WREG.GLS: Weighted-Multiple-Linear Regression Program (WREG)
In wfarmer-usgs/WREG: USGS WREG v. 3.00

Description Usage Arguments Details Value Examples

The WREG.GLS function executes the multiple linear regression analysis using generalized least-squares regression.

WREG.GLS(
  Y,
  X,
  recordLengths,
  LP3,
  basinChars,
  transY,
  x0 = NA,
  alpha = 0.01,
  theta = 0.98,
  peak = T,
  distMeth = 2,
  regSkew = FALSE,
  MSEGR = NA,
  TY = 2,
  legacy = FALSE
)

`Y`	A numeric vector of the dependent variable of interest, with any transformations already applied.
`X`	A numeric matrix of the independent variables in the regression, with any transformations already applied. Each row represents a site and each column represents a particular independe variable. (If a leading constant is used, it should be included here as a leading column of ones.) The rows must be in the same order as the dependent variables in `Y`.
`recordLengths`	A numeric matrix whose rows and columns are in the same order as `Y`. Each `(r,c)` element represents the length of concurrent record between sites `r` and `c`. The diagonal elements therefore represent each site's full record length.
`LP3`	A numeric matrix containing the fitted Log-Pearson Type III standard deviate, standard deviation and skew for each site. The columns of the matrix represent S, K, G, and an option regional skew value `GR` required by WREG.GLS with regSkew = TRUE. The order of the rows must be the same as `Y`.
`basinChars`	A dataframe containing three variables: `StationID` is the identifier of each site, `Lat` is the latitude of the site, in decimal degrees, and `Long` is the longitude of the site, in decimal degrees. The sites must be presented in the same order as `Y`.
`transY`	A required character string indicating if the the dependentvariable was transformed by the common logarithm ('log10'), transformed by the natural logarithm ('ln') or untransformed ('none').
`x0`	A vector containing the independent variables (as above) for a particular target site. This variable is only used for ROI analysis.
`alpha`	A numeric. `alpha` is a parameter used in the estimated cross-correlation between site records. See equation 20 in the WREG v. 1.05 manual. The arbitrary, default value is 0.01. The user should fit a different value as needed.
`theta`	A numeric. `theta` is a parameter used in the estimated cross-correlation between site records. See equation 20 in the WREG v. 1.05 manual. The arbitrary, default value is 0.98. The user should fit a different value as needed.
`peak`	A logical. Indicates if the event being modeled is a peak flow event or a low-flow event. `TRUE` indicates a peak flow, while `FALSE` indicates a low-flow event.
`distMeth`	A numeric. A value of `1` indicates that the "Nautical Mile" approximation should be used to calculate inter-site distances. A value of `2` designates the Haversine approximation. See `Dist.WREG`. The default value is `2`. (See the `Legacy` details below.)
`regSkew`	A logical vector indicating if regional skews are provided with an adjustment required for uncertainty therein (`TRUE`). The default is `FALSE`.
`MSEGR`	A numeric. The mean squared error of the regional skew. Required only if `regSkew = TRUE`.
`TY`	A numeric. The return period of the event being modeled. Required only for “GLSskew”. The default value is `2`. (See the `Legacy` details below.)
`legacy`	A logical. A value of `TRUE` forces the WREG program to behave identically to WREG v. 1.05, with BUGS and all. It will force `TY=2` and `DistMeth=1`. For ROI regressions, it will also require a specific calculation for weighing matrices in “WLS” (`Omega.WLS.ROImatchMatLab`), “GLS”, and “GLSskew” (see `Omega.GLS.ROImatchMatLab`) Further details are provided in `WREG.RoI`

In this implementation, the weights for generalized least-squares regression are defined by intersite correlations and record lengths. See manual for details.
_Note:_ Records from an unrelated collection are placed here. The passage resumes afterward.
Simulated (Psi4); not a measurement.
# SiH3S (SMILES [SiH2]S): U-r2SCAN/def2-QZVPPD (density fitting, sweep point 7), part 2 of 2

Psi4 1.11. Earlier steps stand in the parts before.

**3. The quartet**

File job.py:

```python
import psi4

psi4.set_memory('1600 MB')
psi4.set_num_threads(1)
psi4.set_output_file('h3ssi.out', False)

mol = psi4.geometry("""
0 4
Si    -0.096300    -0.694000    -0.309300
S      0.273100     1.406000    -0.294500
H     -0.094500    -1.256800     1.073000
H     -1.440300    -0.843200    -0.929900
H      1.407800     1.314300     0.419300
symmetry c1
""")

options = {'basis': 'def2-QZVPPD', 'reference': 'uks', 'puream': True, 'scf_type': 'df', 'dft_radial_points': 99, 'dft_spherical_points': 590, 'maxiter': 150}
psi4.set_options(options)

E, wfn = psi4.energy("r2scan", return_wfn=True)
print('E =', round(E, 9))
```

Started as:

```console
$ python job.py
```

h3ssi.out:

The logical handle Legacy has been included to test that this program returns the same results as WREG v. 1.05. In the development of this code, some idiosyncrasies of the MatLab code for WREG v. 1.05 became apparent. Setting Legacy equal to TRUE forces the code to use the same idiosycrasies as WREG v. 1.05. Some of these idosyncrasies may be bugs in the code. Further analysis is needed. For information on the specific idiosyncrasies, see the notes for the Legacy input and the links to other functions in this package.

All outputs are returned as part of a list. The elements of the list depend on the type of regression performed. The elements of the list may include:

`Coefs`	A data frame composed of four variables: (1) `Coefficient` contains the regression coefficeints estimated for the model, (2) `Standard Error` contains the standard errors of each regression coefficient, (3) `tStatistic` contains the Student's T-statistic of each regression coefficient and (4) `pValue` contains the significance probability of each regression coefficient.
`ResLevInf`	A data frame composed of four variables for each site in the regression. `Residual` contains the model residuals. `Leverage` contains the leverage of each site. `Influence` contains the influence of each site. `VarPred` contains the variance of prediction at each site.
`LevLim`	The critical value of leverage. See `Leverage`
`InflLim`	The critical value of influence. See `Influence`
`LevInf.Sig`	A logical matrix indicating if the leverage (column 1) is significant and the influence (column 2) is significant for each site in the regression.
`PerformanceMetrics`	A list of not more than ten elements. All regression types return the mean squared error of residuals (`MSE`), the coefficient of determination (`R2`), the adjusted coefficient of determination (`R2_adj`) and the root mean squared error (`RMSE`, in percent). The pseudo coefficient of regression (`R2_pseudo`), the average variance of prediction (`AVP`), the standard error of prediction (`Sp`, in percent), a vector of the individual variances of prediction for each site (`VP.PredVar`), the model-error variance (`ModErrVar`) and the standardized model error variance (`StanModErr`, in percent) are also returned. Details on the appropriateness and applicability of performance metrics can be found in the WREG manual.
`X`	The input predictors.
`Y`	The input observations.
`fitted.values`	A vector of model estimates from the regression model.
`residuals`	A vector of model residuals.
`Weighting`	The weighting matrix used to develop regression estimates.
`Input`	A list of input parameters for error searching. Currently empty.

# Import some example data
peakFQdir <- paste0(
  file.path(system.file("exampleDirectory", package = "WREG"),
    "pfqImport"))
gisFilePath <- file.path(peakFQdir, "pfqSiteInfo.txt")
importedData <- importPeakFQ(pfqPath = peakFQdir, gisFile = gisFilePath)

# Organizing input data
lp3Data <- importedData$LP3f
lp3Data$K <- importedData$LP3k$AEP_0.5
Y <- importedData$Y$AEP_0.5
X <- importedData$X[c("Sand", "OutletElev", "Slope")]
recordLengths <- importedData$recLen
basinChars <- importedData$BasChars
transY <- "none"

# Run GLS regression
result <- WREG.GLS(Y, X, recordLengths, LP3 = lp3Data, basinChars, transY)